Opened 2 years ago

Last modified 11 months ago

#23878 new enhancement

Attempt rewriting buffers.c in Rust

Reported by: isis Owned by:
Priority: Medium Milestone: Tor: unspecified
Component: Core Tor/Tor Version:
Severity: Normal Keywords: rust-pilot, rust, datatypes, 034-triage-20180328, 034-removed-20180328
Cc: manishearth@…, chelseakomlo Actual Points:
Parent ID: Points: 3
Reviewer: Sponsor:

Description

In buffers.c, we define buf_t, which is essentially a doubly-linked list comprised of chunks of contiguously-allocated memory. During the Montréal meeting, we identified buf_t as a potentially good candidate datatype for reimplementation in Rust.

My understanding of possibly the ideal way to do this (after talking with Alex Crichton, without boats, nickm, and Nika Layzell) would be to entirely rethink the implementation in terms of a VecDeque<Bytes> using VecDeque from the stdlib and Bytes or another buffer type from the bytes crate. If this is something which works out, we could then (hopefully!) expose a similar API as to the C interface. (If that doesn't work out, there's only a couple points in the code which appear to rely on the current implementation of buf_t.)

Child Tickets

TicketTypeStatusOwnerSummary
#26754enhancementneeds_revisionstop using BUFFERS_PRIVATE
#27319defectnewremove buf_get_oldest_chunk_timestamp()

Change History (10)

comment:1 Changed 2 years ago by manish.earth

Cc: manishearth@… added

comment:2 Changed 2 years ago by manish.earth

Probably a thin wrapper around VecDeque<u8> would work better; Bytes seems to itself be a growable buffer (which also does stuff like reference counting).

Looking at the C API in buffers.h there doesn't seem to be any reason why we can't expose the same API.

(I don't mind taking a crack at this if I get the time, but I also don't want to take the place of someone who wants to learn Rust/Rust FFI through this exercise)

comment:3 Changed 2 years ago by manish.earth

Oh, I misunderstood the code; yeah, VecDeque<Vec<u8>> would be good (VecDeque<Bytes> is similar but has extremely minor refcounting overhead which we probably can live with)
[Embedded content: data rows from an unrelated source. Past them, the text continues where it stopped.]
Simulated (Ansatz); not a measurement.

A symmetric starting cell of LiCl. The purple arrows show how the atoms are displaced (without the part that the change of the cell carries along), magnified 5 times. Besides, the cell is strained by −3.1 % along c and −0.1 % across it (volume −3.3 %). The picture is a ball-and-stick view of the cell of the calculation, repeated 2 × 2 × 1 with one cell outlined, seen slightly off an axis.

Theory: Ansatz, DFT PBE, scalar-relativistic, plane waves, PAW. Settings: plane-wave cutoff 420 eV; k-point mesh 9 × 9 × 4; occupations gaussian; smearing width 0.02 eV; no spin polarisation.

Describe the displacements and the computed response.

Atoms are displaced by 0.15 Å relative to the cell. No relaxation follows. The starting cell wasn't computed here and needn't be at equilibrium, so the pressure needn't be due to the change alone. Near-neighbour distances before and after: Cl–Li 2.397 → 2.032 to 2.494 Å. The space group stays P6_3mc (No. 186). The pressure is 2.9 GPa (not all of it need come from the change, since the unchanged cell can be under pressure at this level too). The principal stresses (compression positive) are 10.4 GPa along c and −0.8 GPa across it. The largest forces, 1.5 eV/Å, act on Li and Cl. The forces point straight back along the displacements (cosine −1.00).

comment:4 Changed 2 years ago by chelseakomlo

Cc: chelseakomlo added

comment:5 Changed 21 months ago by nickm

Keywords: 034-triage-20180328 added

comment:6 Changed 21 months ago by nickm

Keywords: 034-removed-20180328 added

Per our triage process, these tickets are pending removal from 0.3.4.

comment:7 Changed 20 months ago by nickm

Milestone: Tor: 0.3.4.x-finalTor: unspecified

These tickets, tagged with 034-removed-*, are no longer in-scope for 0.3.4. We can reconsider any of them, if time permits.

comment:8 Changed 17 months ago by cypherpunks

Since d8b34e0886c9fd08fb51e0de4fadca7da82056ff, buffers.c has been split and refactored four ways now, so there are three callers in the C code that still dig into the implementation detail guts of buf_t in search of raw pointers, presumably with the benefit of zero-copy performance.

Could compress_buf.c, buffers_net.c, and buffers_tls.c just switch to using the single-copy public API, or should a new zero-copy API be added that the Rust version can implement too?

It could be something that synchronously invokes a callback exposing a raw pointer, so that the return value tells buf_t how many bytes were written/read, and the callback serves as a clear sign to users that the pointer is not guaranteed to remain valid past the end of that function.

typedef size_t (*buf_read_cb)(const char *string, size_t string_len, void *data);
typedef size_t (*buf_write_cb)(char *string, size_t string_len, void *data);

void buf_read_call(buf_t *buf, buf_read_cb *cb, void *data);
void buf_write_call(buf_t *buf, buf_write_cb *cb, void *data);
Last edited 17 months ago by cypherpunks (previous) (diff)

comment:9 in reply to:  8 Changed 17 months ago by nickm

Replying to cypherpunks:

Since d8b34e0886c9fd08fb51e0de4fadca7da82056ff, buffers.c has been split and refactored four ways now, so there are three callers in the C code that still dig into the implementation detail guts of buf_t in search of raw pointers, presumably with the benefit of zero-copy performance.

Could compress_buf.c, buffers_net.c, and buffers_tls.c just switch to using the single-copy public API, or should a new zero-copy API be added that the Rust version can implement too?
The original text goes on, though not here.